Keeping Switches from Sticking

I already made the mistake of gluing a couple of my switches down to my roadbed and now they won’t work. I am using Woodland Scenics foam tack glue and track-bed, so I am thinking that I will just have to cut out the section of track bed under the switch and replace it. This might be a hard job. Any other suggestions?

Also, how can I avoid gluing a switch shut when gluing my ballast down?

You shouldn’t use any glue to hold the turnout down anywhere near the moving parts. A bit of glue on each end of turnout will be sufficient. Some modellers will “float” the entire turnout, relying on the adjacent track to hold the turnout in place. For ballasting, be very careful and again avoid the critical working areas.

In my later installations, I’ve notched the roadbed where the throwbar sits, so that there is no contact with the roadbed. That will prevent the throwbar from getting glued to the roadbed even if a bit of glue gets in there.

You may be able to free up the turnout if you can slide a credit card between the roadbed and the turnout to loosen the glue, assuming it’s just a bit that’s causing the problem. A razor blade or knife might work if the “softer” approach of a credit card doesn’t do it.

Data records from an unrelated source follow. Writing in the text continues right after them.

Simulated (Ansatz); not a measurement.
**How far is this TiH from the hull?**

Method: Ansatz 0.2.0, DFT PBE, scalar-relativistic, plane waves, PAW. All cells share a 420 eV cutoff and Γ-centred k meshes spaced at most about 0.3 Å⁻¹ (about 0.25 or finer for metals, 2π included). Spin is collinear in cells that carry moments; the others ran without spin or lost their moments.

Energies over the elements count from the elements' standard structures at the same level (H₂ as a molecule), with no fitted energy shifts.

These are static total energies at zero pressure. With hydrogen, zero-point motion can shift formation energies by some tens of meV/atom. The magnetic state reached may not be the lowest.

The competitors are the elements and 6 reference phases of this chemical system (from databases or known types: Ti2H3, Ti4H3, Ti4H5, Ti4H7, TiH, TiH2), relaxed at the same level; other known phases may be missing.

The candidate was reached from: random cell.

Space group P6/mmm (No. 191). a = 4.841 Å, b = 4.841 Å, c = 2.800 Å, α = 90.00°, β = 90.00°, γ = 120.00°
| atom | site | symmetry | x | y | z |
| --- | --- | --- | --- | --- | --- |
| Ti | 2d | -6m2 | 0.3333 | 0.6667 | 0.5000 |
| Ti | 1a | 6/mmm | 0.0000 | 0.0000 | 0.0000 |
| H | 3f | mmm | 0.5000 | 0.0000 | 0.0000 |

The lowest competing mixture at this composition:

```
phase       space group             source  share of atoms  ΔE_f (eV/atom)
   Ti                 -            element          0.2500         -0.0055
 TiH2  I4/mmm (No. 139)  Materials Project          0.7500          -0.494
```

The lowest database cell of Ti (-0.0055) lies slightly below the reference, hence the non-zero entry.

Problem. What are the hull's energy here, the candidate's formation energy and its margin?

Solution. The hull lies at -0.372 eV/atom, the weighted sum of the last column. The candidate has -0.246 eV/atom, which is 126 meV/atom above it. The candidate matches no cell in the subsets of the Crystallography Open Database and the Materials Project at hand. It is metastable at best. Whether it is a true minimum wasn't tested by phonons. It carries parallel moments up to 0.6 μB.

Most of us have had to rip up recently-laid track to fix problems with it, so at least you’re in good company. Once you get it working, join us over at the Beer Barn and laugh about it.

Before ballasting, drop some oil (Labelle engine oil will do it) into the area under and around the throwbar. That way, the glue/water will not mix with it when you apply it to the ballast.

And don’t forget to do the same around the rivet/hinge area of the point assembly if you’re using the typical pre-fab turnouts that don’t use a continuous rail from point to frog.